Sunday, 9 April 2017

Vladimir Soloviev: A Russian Newman, by Michel D'Herbigny



This is the classic biography on Vladimir Soloviev, at least from a Catholic perspective. D'Herbigny was the first to make the comparison between the great Russian convert to Catholicism and the famous convert from Anglicanism. Our author acknowledges that there are significant differences between Soloviev and Newman, most especially in that Newman was a clergyman, while Soloviev was a layman. However, they were akin in their deep attachment to the traditions from which they had come. It may also be said that they are alike in the influence they have had on their respective traditions; Newman greatly influenced Anglicanism, while Soloviev had his influence on Orthodoxy, especially in the theology of Sergius Bulgakov.
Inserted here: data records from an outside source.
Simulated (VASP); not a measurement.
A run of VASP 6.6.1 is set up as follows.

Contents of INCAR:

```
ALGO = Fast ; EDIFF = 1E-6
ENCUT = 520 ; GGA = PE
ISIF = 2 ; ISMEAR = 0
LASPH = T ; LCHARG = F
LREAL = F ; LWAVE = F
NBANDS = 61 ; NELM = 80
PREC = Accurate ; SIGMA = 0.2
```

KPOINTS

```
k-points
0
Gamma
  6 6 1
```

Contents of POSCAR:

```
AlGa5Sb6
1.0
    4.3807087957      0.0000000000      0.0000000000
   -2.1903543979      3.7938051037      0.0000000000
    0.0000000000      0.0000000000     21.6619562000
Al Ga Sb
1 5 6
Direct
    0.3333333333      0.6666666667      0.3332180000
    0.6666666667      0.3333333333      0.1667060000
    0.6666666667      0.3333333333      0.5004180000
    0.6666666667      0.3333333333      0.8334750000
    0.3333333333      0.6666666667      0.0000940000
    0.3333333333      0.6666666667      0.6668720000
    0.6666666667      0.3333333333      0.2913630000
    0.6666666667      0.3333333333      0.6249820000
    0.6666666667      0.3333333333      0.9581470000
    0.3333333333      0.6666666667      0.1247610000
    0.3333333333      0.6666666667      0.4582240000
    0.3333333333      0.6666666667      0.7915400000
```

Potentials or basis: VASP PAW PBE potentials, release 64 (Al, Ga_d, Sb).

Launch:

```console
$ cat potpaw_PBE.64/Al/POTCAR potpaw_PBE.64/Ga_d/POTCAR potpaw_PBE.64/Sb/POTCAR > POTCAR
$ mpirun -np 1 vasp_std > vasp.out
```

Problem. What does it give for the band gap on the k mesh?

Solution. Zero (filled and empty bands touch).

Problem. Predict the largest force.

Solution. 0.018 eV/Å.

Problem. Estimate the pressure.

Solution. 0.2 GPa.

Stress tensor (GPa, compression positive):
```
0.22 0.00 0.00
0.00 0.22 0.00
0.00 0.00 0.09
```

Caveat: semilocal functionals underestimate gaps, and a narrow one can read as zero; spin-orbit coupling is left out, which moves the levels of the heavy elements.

This book provides some useful background to Russian thought in the 19th century and explains how Soloviev engaged with contemporary debates between Westernizers and Slavophiles, as well as Tolstoy and Soloviev's views on his ideas. It provides a good sketch of Soloviev's intellectual career, looking at his philosophy and ethical views, before dealing with his theology over the course of three chapters. The last of these theological chapters deals with his master work, Russia and the Universal Church, which should be on the reading list of every Catholic. The book ends with a chapter about the ascetic character and personal qualities of the man.

My only significant complaint about this is that it never brings up Soloviev's Sophiology, his ideas about divine wisdom. Nor does it mention his strange mystical encounters with 'Lady Wisdom,' both as a child and as an adult. Sophiology was a key part of his thought and proved to be one of his main influences.